I have a webmachine REST API server running on one machine. in anticipation of having more traffic that this machine cannot handle, i would need to expand to other nodes on other cpu`s. is there a way of configuring this?
if not what is the right way of distribution here, would i need to do it manually through OTP, concurrent workers and supervisors? where a worker is spawned and ships the request to the neighboring machine.
It kind of depends on your use case. Best way would be observing where you experience problems, and react accordingly.
You could look at your application as three separate parts. First one would be REST interface, second could be businesses logic (little more later), and third would be the data itself (resources, lets call it data store, but it could be even just another service).
This one is simplest. I assume you are using separate service for this (like Riak cluster), where you could do your scaling separately. One thing you could look into is just making sure connection between Webmachine and your data store can scale enough for your needs.
If your server just can not handle enough requests, just put another one next to it. You can router to dispatch request to both of therm, ans since they will use same data store, they will stay in "sync".
REST being based on http assumes stateless communication. Meaning, any two requests (form same user or two different ones) don't share any resources and can be handled by different applications (you also don't have to share anything between your Webmachine instances).
In theory you should not have any of this in your REST API server, but still lets discuss this a little bit.
Some of your requests might require little more work than just serving content. You might be doing some computation (like serving statistics that need to be generated). You might be updating some resource, that need to change more that one data in one place (one could think of it as of transaction). It could call for more computational power, or state synchronization, which would make scaling harder.
Way around this would be separating REST from such logic. Especially introducing micro-services, which you could scale up or down independently from Webmachine itself.

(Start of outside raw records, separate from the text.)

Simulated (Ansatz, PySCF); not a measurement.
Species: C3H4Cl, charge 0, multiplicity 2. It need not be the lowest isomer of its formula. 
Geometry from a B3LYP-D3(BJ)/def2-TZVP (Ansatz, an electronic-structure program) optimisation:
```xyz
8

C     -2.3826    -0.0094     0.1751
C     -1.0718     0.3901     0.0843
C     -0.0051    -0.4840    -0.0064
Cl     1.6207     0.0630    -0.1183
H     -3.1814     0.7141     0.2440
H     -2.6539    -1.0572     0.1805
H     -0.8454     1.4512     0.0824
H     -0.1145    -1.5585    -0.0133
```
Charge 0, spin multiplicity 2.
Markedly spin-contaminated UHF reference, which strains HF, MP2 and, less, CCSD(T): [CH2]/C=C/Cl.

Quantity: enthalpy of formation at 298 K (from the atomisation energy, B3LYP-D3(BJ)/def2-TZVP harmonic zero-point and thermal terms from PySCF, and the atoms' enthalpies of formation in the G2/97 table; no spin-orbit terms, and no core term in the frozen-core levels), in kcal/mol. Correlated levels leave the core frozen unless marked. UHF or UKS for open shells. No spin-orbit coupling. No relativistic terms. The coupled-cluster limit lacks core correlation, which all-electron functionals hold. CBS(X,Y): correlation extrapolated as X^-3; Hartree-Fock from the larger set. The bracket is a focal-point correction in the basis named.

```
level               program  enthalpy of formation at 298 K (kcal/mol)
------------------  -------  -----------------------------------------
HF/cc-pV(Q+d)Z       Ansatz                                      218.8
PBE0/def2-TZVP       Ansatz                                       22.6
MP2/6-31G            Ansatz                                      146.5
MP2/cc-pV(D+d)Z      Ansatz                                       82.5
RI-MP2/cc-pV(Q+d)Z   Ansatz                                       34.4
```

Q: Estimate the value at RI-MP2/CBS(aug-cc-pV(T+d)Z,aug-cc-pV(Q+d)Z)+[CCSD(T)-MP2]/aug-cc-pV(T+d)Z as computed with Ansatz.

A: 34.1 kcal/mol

In Erlang you could actually introduce separate applications inside Erlang VM. Those again could be scaled up with use of Distributed Erlang (and little more in this topic and pull of workers (like poolboy. I would recommend this approach for start, since it is easiest to implement, and due to async nature of Erlang it could always easily be ported to external micro-service.
You also should check if your box can handle such traffic. One of most common mistakes is not increasing maximal number of file descriptors in your production. But again, first you should observe such problems, and then react to them. Premature optimization in most cases doesn't pay off.
You can monitor our applications and system resources with tools like Exometer or more out-of-the-box WombatOAM.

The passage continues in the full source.